A Montgomery County judge yesterday sentenced Benjamin Sifrit to 38 years in prison for killing and dismembering a Virginia tourist in Ocean City last year, calling him a “butcher” who killed for no apparent reason.
A visibly angry Circuit Judge Paul Weinstein also said he didn’t believe Sifrit’s story that his wife was the sole killer.
“This was nothing more than a thrill killing that you and your wife committed,” Judge Weinstein said while imposing the sentence, which included the maximum penalty of 30 years on the murder charge.

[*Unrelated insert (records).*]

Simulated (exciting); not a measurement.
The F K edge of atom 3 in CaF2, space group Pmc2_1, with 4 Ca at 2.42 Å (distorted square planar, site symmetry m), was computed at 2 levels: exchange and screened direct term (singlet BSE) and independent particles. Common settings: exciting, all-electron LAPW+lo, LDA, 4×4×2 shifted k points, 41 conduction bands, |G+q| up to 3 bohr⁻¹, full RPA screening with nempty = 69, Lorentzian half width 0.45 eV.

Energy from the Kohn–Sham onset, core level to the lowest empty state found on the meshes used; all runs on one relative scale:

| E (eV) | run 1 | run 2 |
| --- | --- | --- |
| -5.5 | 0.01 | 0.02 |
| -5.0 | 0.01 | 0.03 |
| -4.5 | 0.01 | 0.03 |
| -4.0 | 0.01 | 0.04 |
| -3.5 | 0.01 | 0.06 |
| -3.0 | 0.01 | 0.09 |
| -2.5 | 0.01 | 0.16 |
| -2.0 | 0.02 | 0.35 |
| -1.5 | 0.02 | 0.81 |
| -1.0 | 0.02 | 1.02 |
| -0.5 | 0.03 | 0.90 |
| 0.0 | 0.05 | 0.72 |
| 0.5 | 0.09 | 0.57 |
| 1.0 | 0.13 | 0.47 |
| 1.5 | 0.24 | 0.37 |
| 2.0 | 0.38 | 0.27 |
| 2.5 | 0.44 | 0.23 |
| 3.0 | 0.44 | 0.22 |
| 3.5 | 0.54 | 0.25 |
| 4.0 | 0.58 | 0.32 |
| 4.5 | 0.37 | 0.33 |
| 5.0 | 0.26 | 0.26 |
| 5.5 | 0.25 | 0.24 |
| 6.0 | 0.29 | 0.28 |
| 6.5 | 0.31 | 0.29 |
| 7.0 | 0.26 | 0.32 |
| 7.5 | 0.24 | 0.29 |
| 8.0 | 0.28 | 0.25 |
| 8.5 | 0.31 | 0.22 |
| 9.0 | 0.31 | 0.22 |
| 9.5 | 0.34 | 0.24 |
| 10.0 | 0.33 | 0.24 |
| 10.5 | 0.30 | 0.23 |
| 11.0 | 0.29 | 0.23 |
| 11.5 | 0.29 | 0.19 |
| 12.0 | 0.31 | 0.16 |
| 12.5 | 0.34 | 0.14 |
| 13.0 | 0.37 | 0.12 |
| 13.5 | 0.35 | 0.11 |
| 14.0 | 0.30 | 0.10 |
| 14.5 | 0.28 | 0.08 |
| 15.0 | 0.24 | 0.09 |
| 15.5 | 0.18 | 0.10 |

Sifrit, 25, was convicted in April of second-degree murder in the death of Martha Crutchley of Fairfax City. Miss Crutchley, 52, and her companion, Joshua Ford, 31, were killed and cut into pieces after a night of partying with Sifrit and his wife, Erika.
Judge Weinstein took the unusual step of criticizing the jury for failing to convict Sifrit of wrongdoing in Mr. Ford’s killing, saying it was one of the few times in his 20 years on the bench that he disagreed with a jury verdict.
Judge Weinstein said he would appear at any parole hearing for Sifrit to object to early release. Sifrit will not be eligible for parole until he has served at least half his sentence.
Sifrit sat stone-faced through much of the 45-minute hearing, even as Miss Crutchley’s relatives tearfully described their loss and pleaded with Judge Weinstein to impose the maximum penalty. Sifrit did not make a statement.
His attorney, William Brennan, said Judge Weinstein was “very understanding and fair” with his sentence.
Mr. Brennan said he would appeal the second-degree murder conviction.
Miss Crutchley’s relatives said the murder robbed them of “Geney,” a caring person who helped her sister deal with her husband’s death, loved her granddaughter dearly and planted roses with her stepdaughter.
“Geney’s murder has deprived me of my best friend, my most ardent supporter,” said her sister, Anita Flickinger of Phoenix.
Sifrit also pleaded guilty yesterday to robbing a Hooters restaurant in Ocean City just days after the murders. Judge Weinstein sentenced Sifrit to three years in prison for the crime as part of the overall 38-year sentence.
Police found Sifrit and his wife, both of Altoona, Pa., carrying merchandise out of the restaurant — an arrest that led to charges in the tourist murders.
Miss Crutchley and Mr. Ford’s driver’s licenses were in Erika Sifrit’s purse, as were several bullet casings. Erika Sifrit also wore Mr. Ford’s ring on a chain around her neck.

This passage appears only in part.